A lighthearted look at news, events, culture and everyday life in New York. The opinions expressed are solely those of the writer.
By Nina Pajak
Sochi, Sochi, Sochi. Sooochi. So-shee. So-chee.
At least it’s a fun word to say. How do you say it, again?
Whatever your thoughts regarding the location for the 22nd Winter Olympics–say, that it’s a bastion of corrupt government, human rights violations, terrorism, mass dog murder, and egregiously poor budgeting, for instance–I think it’s important to remember that it’s all about the games now. These athletes have worked their whole lives to represent their countries on the world stage, and it’s pretty darn amazing to watch them do their thing. It isn’t their fault the IOC is filled with a bunch of stinky buttheads whose decision-making skills are dubious at best. So despite the fact that I would like to type a bunch of unprintable words right now, I’m going to compartmentalize and simply cheer on our compatriots as they hurl their finely-tuned bodies down mountains and luges and into the air and across ice. I love winter sports.
I mean watching them, of course. Not participating in them. Oh goodness me, no.
That’s okay. Those attempting to shepherd babies and young children through these brutal winter months have their own challenges with which to contend. Perhaps they don’t require the same level of training and preparation as the ones on display in Sochi right now, which is good because the athletes largely have none of each, whatsoever. But make no mistake: these sports are mentally and physically taxing, and not for the faint of heart. Welcome to the 2014 Winter Parenting Olympic Games.
First, we’ve got the Freestyle Cross Country Stroller Walk. Athletes must contend with massive snowbanks blocking corners, sidewalks coated in an uneven, inches-deep layer of sheer ice, snow-narrowed streets and walkways, irritated pedestrians, irresponsible winter drivers, and invisible puddles camouflaged by slush all while steering a device which contains precious cargo and was barely intended to go outdoors, let alone off-road. Points are lost and awarded for speed, safety, grace, creativity (in swearing under ones breath), and perseverence when that sucker just. Won’t. Go.
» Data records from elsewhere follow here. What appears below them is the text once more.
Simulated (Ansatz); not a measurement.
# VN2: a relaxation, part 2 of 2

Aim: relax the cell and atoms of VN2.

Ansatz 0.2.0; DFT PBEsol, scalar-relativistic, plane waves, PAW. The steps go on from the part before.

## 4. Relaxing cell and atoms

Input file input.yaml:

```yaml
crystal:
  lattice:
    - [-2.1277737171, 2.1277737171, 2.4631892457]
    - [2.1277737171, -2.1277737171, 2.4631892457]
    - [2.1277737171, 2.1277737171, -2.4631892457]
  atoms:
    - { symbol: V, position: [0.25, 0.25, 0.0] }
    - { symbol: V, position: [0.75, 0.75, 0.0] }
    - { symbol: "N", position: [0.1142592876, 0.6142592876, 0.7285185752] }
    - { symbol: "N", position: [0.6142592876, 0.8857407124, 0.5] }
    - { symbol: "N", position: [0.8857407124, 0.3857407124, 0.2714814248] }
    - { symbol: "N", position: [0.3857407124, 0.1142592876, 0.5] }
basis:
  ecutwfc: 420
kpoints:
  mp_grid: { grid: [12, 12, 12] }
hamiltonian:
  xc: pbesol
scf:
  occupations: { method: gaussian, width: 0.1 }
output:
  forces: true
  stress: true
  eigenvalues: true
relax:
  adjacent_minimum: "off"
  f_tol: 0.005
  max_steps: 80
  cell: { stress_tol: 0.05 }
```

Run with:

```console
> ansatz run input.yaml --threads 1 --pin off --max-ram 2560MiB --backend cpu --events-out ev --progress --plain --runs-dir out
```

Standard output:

Switching gears, the sport of Indoor Endurance (solo and pairs) is a game played above-the-neck. Competitors are placed in a confined space with a tiny, irrational, often non-verbal human whose every need and whim must be addressed and who has the attention span of a goldfish. Solo athletes must not only survive by their wits and ingenuity, but must also remain awake in touch with reality throughout the course of play. Pairs teams must both emerge alive and uninjured to be considered for a medal.
When children are kept indoors, they are understimulated. Understimulated children tend to resent the very suggestion that they should take a nap. Similar to its Summer Olympics counterpart, Naptime Cage Match, the Winter game of Pacifier Hurling involves speed, reflexes, and strength. Participants must dodge, retrieve, and replace dozens of pacifiers being furiously chucked from the baby’s crib, all without disrupting the quiet or turning on the lights. They will come fast and furious and land in all corners of the room, hidden under and behind furniture. These athletes are renowned for their deep knee bends, squats, jumps, and cat-like movements. Between Olympics, many of them also compete in the XYZ-Games’ storied High Chair Gauntlet, a similar if more intense version of this event.
Baby Wrestling is something of a sport for all seasons. The Winter version challenges athletes to stuff an irate, squirming, stiff, uncooperative, overheated baby into a warm coat, mittens, a hat, and booties. Gear must be properly and completely zipped and buttoned, and items removed by the baby at any point en route to the finish line mean instant disqualification.
There’s also the Don’t Eat Carbs event, during which parents must will themselves not to stuff simple carbohydrates in their mouths throughout the day, during the intermittent two-minute intervals they’re given to eat something while the baby is playing quietly, sleeping, or distracted. Likewise, there’s the ever-popular How Many Tortilla Chips Can You Stress Eat Before You Can’t Ignore The Crying Any Longer, which is very popular among athletes who cross-compete in games like the aforementioned Naptime Cage Match and Cry It Out Battle of Wills.
The 2014 Winter Parenting Olympics is sponsored by the Polar Vortex, Wintry Mix, and white wine. A whole lot of white wine.